For a chunk of the CE 2nd millennia, China's org-chart had four layers :
- - 士 governors / upper
- - 农 farmers / cyclical
- - 工 artisans / lower
- - 商 traders / lower
During the most egalitarian periods, class transition was facilitated by exams. Exams! Grades! But with immediate, formal, class ascension : so "academia" was important among parts of this culture.
Value systems mutated over the centuries, around economic cycles, and geopolitical events : some periods were more egalitarian, others were more oligarchic. In the 21st century, where are these, on the global scale, beyond Chinese society?
- - 商 traders / global trade development has brought most emphasis on this class of the world's citizens; esteem is reserved for the lowly masses, but respected in their approach to ascension.
- - 士 governors / law makers are subservient in many parts of the world, but it is a political age, and so they hog the limelight, without true accompanying power.
- - 工 artisans / technologists have grown in esteem as turn of the 20th/21st century has seen a small renaissance of software. (Broadly, all manufacturing entrepreneurs would fall into this category.)
- - 农 farmers / again, the global trade environment has stratified these into the haves and have-nots. On one hand, no one wants to be a servant farmer ( orange picker ), on the other, everyone wants to homestead ( do the farmergram ).
I'm ethnically Chinese, though I've never been there. Most of my life has been lived in Malaysia, just down the coast, where my fathers's family moved when he was a child. My mother's family has been here for a few generations.

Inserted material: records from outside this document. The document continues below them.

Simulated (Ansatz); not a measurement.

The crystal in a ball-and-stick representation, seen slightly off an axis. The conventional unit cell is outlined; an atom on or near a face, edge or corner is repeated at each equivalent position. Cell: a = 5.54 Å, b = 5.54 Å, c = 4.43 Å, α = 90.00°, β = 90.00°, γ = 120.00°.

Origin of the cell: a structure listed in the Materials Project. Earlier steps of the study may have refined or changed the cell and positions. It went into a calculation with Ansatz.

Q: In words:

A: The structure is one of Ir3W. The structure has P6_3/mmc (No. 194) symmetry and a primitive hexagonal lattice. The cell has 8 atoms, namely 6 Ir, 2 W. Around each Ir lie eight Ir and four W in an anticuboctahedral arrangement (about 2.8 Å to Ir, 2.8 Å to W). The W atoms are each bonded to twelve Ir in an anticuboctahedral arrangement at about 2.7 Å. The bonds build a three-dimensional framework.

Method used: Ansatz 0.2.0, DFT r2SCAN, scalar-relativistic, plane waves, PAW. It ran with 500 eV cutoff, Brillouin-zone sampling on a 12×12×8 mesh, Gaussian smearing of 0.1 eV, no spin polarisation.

My father's culture comes from a family of the 士. My mother's from a family of the 商. Most Chinese Malaysians, as diaspora were of the latter variety. My father's type results from the wars of the early 20th century.
As an anthropologist, I've made a point to circle through as many types of cultures as I can get access to. Most of the last 20 years has been focused on supplementing my orientation as 士, with knowledge about the 商, and along the way I have developed some capital as a 工.